Hundreds of rooms but nobody staying, our vast hotels have to serve their time as the living dead before investors get their tax break, writes ANN MARIE HOURIHANE
ZOMBIE HOTELS. Zombie hotels. It just seems too good to be true. What next – the zombie BB? Actually, we’ve all stayed in the zombie BB in our time. But zombie hotels are bigger than zombie BBs. Too big to fail. Whoah, missus.
Is the zombie hotel now going to join Hotel California, Hotel Du Lac and Hotel Babylon in the lexicon of good tourist accommodation gone bad? A zombie hotel sounds much chillier somehow than its foreign cousins, and darker. The strip lights are fizzing in the hallways.
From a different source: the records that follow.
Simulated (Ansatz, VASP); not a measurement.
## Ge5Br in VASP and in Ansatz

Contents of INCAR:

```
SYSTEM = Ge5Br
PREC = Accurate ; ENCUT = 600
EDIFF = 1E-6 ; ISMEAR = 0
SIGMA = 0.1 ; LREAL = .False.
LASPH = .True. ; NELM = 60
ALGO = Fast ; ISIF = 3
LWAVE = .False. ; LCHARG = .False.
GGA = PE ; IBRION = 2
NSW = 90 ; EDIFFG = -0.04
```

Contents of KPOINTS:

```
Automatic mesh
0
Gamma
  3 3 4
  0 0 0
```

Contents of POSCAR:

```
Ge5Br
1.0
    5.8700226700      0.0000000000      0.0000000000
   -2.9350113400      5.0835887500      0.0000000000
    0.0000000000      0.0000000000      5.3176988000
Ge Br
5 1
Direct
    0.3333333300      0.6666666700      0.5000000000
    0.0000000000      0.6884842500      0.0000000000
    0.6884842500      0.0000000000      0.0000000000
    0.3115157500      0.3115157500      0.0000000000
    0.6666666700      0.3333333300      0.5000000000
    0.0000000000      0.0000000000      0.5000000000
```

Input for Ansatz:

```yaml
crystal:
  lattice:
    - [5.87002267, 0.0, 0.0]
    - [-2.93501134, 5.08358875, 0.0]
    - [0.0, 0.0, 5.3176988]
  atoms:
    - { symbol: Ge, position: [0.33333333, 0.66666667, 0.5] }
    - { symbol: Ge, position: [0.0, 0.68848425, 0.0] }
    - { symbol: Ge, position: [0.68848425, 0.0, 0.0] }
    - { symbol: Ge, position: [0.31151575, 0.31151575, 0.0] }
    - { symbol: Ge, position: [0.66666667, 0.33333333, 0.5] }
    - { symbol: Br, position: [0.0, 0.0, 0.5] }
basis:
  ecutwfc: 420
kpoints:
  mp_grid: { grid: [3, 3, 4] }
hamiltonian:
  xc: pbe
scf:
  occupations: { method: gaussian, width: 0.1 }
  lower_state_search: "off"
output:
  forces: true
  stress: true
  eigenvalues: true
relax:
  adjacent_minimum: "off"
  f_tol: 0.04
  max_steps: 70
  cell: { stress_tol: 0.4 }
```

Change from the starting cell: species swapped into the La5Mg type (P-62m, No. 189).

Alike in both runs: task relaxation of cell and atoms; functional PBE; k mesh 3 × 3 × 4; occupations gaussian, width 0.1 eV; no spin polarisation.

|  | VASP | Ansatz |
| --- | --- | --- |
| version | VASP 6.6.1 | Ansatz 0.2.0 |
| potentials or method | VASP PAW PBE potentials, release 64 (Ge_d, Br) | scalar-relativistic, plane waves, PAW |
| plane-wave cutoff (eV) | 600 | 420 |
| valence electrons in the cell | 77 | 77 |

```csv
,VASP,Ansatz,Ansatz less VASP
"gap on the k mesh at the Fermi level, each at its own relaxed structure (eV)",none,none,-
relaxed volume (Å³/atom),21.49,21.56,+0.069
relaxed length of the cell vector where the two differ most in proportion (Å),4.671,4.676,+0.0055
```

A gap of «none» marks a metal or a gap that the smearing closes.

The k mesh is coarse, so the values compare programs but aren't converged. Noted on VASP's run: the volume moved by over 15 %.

In reality, the Burlington looks bright and busy early on a Friday evening. The film director John Boorman is being interviewed, probably for this very newspaper, in the lobby. In the ladies’, the pretty wives of photographers are smoothing their dresses for the AIB Photojournalism Awards, which are being presented on the premises.
The Burlington always had a slightly Soviet air about it – I think it is that chandelier in the lobby – even though our own political parties were fond of it, and held their jamborees here. Now you can get a room for €79 (remember this is a Friday, peak time) without breakfast, and for €105 with breakfast, for two people. You could revive your marriage. The receptionist has that post-boom charm about her. How many rooms does she have? “Five hundred,” she says.
Zombie hotels, zombie hotels. Uncle Fester on the piano every afternoon for the tea dances.
The Berkeley Court is much quieter – old men are being helped to the bar, the executives are gone. In the function room white tables sit waiting for some rugby dinner – a big match beckons.
The Berkeley Court is still hiring out smaller function rooms – a lawyer friend of mine worked here last week. If you wanted to sleep here you could have the Double Deluxe type of room for €69, €89 with breakfast, and you could have a junior suite for €119 – less during the week.
Zombie hotels, zombie hotels – they stalk our landscape, no one is safe. There is no dining room in a zombie hotel: you are the dining room, baby, because zombie hotels feast on live flesh and, sad to say, the flesh of other non-debt encumbered hotels.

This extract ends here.